Even though we completed our move to Philadelphia a year ago, I’m still coming across relics from different times and different places. Recently, from the depths of a file box, I extracted some writing I’d done long ago. I opened the folder warily, because one of my least favorite activities happens to be re-reading something I’d written in the past. I’ve always been the whipping boy of an unsatisfiable task master--me. I’m obsessed by the conviction that whatever and whenever I’ve written, the product deserves to be thoroughly and brutally revised.
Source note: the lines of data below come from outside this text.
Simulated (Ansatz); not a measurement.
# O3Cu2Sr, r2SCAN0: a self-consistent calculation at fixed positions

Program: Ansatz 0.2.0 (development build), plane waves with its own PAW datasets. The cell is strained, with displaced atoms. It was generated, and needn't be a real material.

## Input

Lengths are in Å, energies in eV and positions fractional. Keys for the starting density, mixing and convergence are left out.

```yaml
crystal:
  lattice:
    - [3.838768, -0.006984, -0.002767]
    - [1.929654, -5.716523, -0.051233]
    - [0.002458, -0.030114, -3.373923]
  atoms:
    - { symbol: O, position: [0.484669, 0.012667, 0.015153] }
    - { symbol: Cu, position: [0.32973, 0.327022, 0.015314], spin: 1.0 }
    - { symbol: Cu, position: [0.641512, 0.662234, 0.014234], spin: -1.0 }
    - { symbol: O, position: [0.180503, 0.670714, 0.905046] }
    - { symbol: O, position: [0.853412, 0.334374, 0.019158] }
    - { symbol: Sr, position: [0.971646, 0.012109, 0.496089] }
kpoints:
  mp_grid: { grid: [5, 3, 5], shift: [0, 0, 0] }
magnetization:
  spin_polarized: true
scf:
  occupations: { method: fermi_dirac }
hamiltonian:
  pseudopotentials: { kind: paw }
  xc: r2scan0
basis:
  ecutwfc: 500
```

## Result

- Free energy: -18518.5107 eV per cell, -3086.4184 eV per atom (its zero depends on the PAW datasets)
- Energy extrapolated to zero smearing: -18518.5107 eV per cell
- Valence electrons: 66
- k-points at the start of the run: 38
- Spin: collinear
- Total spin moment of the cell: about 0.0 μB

Some notations on the folder indicated its contents were several decades old. Curiosity overpowered caution, and I read the first page. I was momentarily surprised because its genre was fiction, something I almost never approached, but then, with startling suddenness, I remembered how this anomaly had come to be.

About twenty years ago, we lived in a large Southwestern city, where I became a community columnist for the local newspaper. I liked commenting on sports, the foibles of newbies freshly arrived from the Snowbelt, and, of course, politics, which got a lot of my attention. My least favorite pol happened to be the sheriff of our county, a blustering, tough-talking egotist. His supporters reveled in his hostility to immigrants, and the hard approach he took toward prisoners in county jails. Never one to avoid publicity, he obviously had ambitions for higher office. Despite his flagrant limitations, I wouldn’t have bet on those ambitions going unfulfilled. One day, the paper carried a story about the murder of a little girl. Shortly thereafter, the sheriff announced the arrest of the alleged culprit, an itinerant who was promptly thrown into a cell with a bunch of experienced cons. Predictably, they beat hell out of him and, as a result, he lost his spleen. Problem was, the guy wasn’t the murderer; the real one was apprehended a little later.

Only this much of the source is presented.